Thursday, November 18, 2010

New Practices

Below is a catalog of changes to my practice that I've made in the last few months as a result of either the inquiry process or as part of my habit of wanting to tweak things.

Advanced Composition:

1. Reading papers for grammar before the final draft is due. My students give me an almost-final draft and I read it only for grammar, not for meaning/content. I make quick marks in the margin—circle the error and put an "X" in the margin for every grammatical error. Sometimes I underline unclear sentences. It takes me about 45 minutes to quickly read through all the papers. I put papers back in student boxes the same day, and they get me their revised drafts the next day. Impact: for me, the impact is huge. I spend almost no time correcting (and getting frustrated by correcting) grammatical errors, and can focus exclusively on the flow of ideas in the paper. Still need to check in with my students about how it's working for them.

English 1A

1. For six weeks this term, I tried to grade on my laptop instead of on paper—I thought that I'd be able to give more specific feedback and save some trees. I hated it. I couldn't improve my efficiency at grading, and my grading suddenly became less portable and more subject to distractions.

2. I haven't actually made this change, but I will the next time I teach this course: more models earlier on of what we expect in student writing. I'd really love to break down our rubric with a model paper and show them how that paper demonstrates the skills on the rubric.

3. Introduced metawriting at mid-term. So far, it seems to be a big hit. I'll update and expand after I read course evaluations.

Thursday, October 21, 2010

The Big Picture

Recently, I met with a consultant the school is bringing in to help us with our inquiry work. She pushed a few of my ideas further, and helped me clarify some of the ways I'm going to go about working on this project. But she also suggested that I ask some bigger-picture questions about the curriculum we teach and why we teach what we teach. One of the questions we came up with was: how does the stuff we teach actually lead to critical thinking?

The question came up as I described to her my struggles with teaching literary analysis in a way that lets students' hearts be in their work. It's not easy. So she asked me why we have to teach it at all. I came up with the usual reasons: writing such essays is required in college, and becoming skilled at literary analysis will benefit our students by making them better critical thinkers—if they can dissect a text, then they can dissect anything else. But as I teach freshmen the rudiments of such analysis this fall, I am reminded of just how difficult a genre it is, and just how arbitrary some of the rules may seem. Is asking students to fit into this mold also somehow depriving them of developing their own critical voices? Or are there ways to get them into this mode that allow for more freedom?

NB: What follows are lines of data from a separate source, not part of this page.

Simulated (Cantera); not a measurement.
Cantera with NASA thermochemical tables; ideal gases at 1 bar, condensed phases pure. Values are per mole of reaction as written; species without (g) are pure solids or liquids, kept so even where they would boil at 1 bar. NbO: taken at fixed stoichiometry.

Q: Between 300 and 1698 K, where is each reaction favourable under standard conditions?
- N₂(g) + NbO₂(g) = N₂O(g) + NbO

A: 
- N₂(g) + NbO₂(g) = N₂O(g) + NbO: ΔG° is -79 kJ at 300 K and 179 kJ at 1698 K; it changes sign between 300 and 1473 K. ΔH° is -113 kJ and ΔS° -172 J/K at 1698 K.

In Advanced Comp, I've been experimenting with allowing students to choose their texts for the analytical writing portion of the class. In part, my decision to do so is grounded in the idea that choice is incredibly important to writers. In the real world, scholars choose both their field of study and their concentrations, even though they do have to sometimes take courses (and write papers) that are out of their particular concentration. So why wouldn't high school students benefit from an element of choice in what they study? This year's experiment has gone well: I have four groups reading four books, and they're working with each other to understand the texts and write about them. That doesn't mean that they love expository writing—they're all excited to move on to writing personal narrative next week. But giving them choice does mean that they've made an investment that they have in the texts that they might not otherwise have. As one student put it to me when I asked them how choosing books was different, "Even if I hate the book, I'd still be like, this is cool because I chose it."

But those are seniors; they've spent the last four years working their analytical muscles, and while they don't all feel that they're strong writers, they do know what the expectations are for their writing. What can I do with freshmen to engage them more in the process of writing out their thoughts?

Several things come to mind, many of which I use regularly in my classes: informal writing serves often as a bridge between thinking and talking in class and writing formal papers; open time for journaling gives my students time to use writing for something other than analysis; sometimes I say during a particularly good discussion that the way we're breaking down the text is exactly what students are supposed to do in their essays. But few of these tactics lead to my students' feeling anything more than frustrated with the process of learning to write this way—there isn't always the joy of discovery as students first begin learning to write analytically. Older students do get this joy: once they're not struggling all the time with form, the ideas/content can become engaging in and of itself. At that point, they're thinking critically, and happy to do so.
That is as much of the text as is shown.